(Bloomberg) --

Twenty-two years ago, Chelsea Sexton was laid off from one of her first jobs: General Motors had tasked her and a small group of 20-somethings to help bring the first modern electric vehicle, the EV1, to market.

When GM killed the electric car, it jump-started Sexton’s career of activism. She featured in the famous documentary chronicling the EV1’s demise, then consulted on its more upbeat sequel. She consulted automakers and utilities on going electric, co-founded the consumer advocacy organization Plug In America and advised a venture capital firm to place an early bet on a little company called Tesla.

Today, Sexton has a big job helping dole out billions of dollars worth of US Energy Department loans to companies driving the next phase of the transition to sustainable transportation. She spoke with authority alongside CEOs and senior policymakers at the BNEF Summit in San Francisco this week about just how much impetus there is now for America’s electric vehicle industry to succeed.

“I’ve been watching things grow incrementally for a very long time,” Sexton said onstage Monday. “The momentum pickup in the last year has been really surprising, as well as the sudden focus on supply chain, and specifically the domestic supply chain. The number of folks talking about JVs and onshoring is very different than even just a couple of years ago.”

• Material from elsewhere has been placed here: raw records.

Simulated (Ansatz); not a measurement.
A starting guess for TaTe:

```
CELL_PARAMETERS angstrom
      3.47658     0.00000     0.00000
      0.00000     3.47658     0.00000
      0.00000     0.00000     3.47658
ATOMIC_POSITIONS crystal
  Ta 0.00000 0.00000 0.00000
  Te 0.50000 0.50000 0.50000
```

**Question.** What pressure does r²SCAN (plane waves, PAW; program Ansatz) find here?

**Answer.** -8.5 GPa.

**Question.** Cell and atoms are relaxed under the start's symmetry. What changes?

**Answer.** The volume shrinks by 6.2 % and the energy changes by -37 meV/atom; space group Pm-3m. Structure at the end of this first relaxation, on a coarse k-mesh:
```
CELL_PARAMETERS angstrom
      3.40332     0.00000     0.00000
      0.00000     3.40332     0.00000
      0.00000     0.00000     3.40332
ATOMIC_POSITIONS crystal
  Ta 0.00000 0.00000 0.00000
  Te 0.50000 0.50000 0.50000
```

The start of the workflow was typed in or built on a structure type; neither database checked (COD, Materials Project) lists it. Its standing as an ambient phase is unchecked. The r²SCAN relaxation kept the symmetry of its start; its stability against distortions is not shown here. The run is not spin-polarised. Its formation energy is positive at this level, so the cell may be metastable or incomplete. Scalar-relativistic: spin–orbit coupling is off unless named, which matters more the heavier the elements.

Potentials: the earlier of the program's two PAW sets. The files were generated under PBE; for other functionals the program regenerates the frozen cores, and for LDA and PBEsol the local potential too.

The DOE’s loan office is remembered for money issued to automakers including Ford, Nissan and Tesla during the Obama administration. The amounts involved then were chump change compared to the $370 billion in investments the US will make in energy and climate programs over the next decade under the Inflation Reduction Act.

Included within that is about $11.7 billion for the DOE’s Loans Program Office, which hadn’t cut a check through the Advanced Technology Vehicles Manufacturing Loan Program since 2011. In June, DOE announced its first such loan in more than a decade, sending $102.1 million to Syrah Technologies, the first battery-grade natural graphite active anode material supplier in the US.

“We are very quickly finding that a program that was once known for making cars is actually more of a component and supply chain program now,” Sexton said.

Of course, the work DOE is doing is just one corner of what will be a broad and immensely challenging effort to actually execute what the IRA set out to do: confront what is an existential climate crisis in a way that creates US jobs and economic opportunities.

It won’t be easy. Mary Nichols, the former chair of California’s powerful Air Resources Board, spoke during the same panel as Sexton about the “dirty, ugly business” of  mining metals for electric-vehicle batteries, and the “even dirtier, uglier business” of refining those materials, noting that such projects often are gummed up by community opposition and drawn-out permitting processes.

She’s also concerned about the extent to which electric cars are becoming part of the US culture wars. If one of former President Donald Trump’s stump speeches this weekend was any guide, Republicans see it in their political interest to rail against real or imagined attempts to mandate gas stoves and cars.

Encouragingly, progress is being made off the campaign trail and conference circuit — including by the very company that made the regrettable decision to pull the plug on an EV two decades ago.

On Tuesday, GM announced what it billed as the biggest-ever investment by an automaker to produce battery raw materials, putting $650 million into developing the US’s largest lithium deposit.

America still has quite a ways to go in its electric journey, but it’s come a long way since Sexton was without work.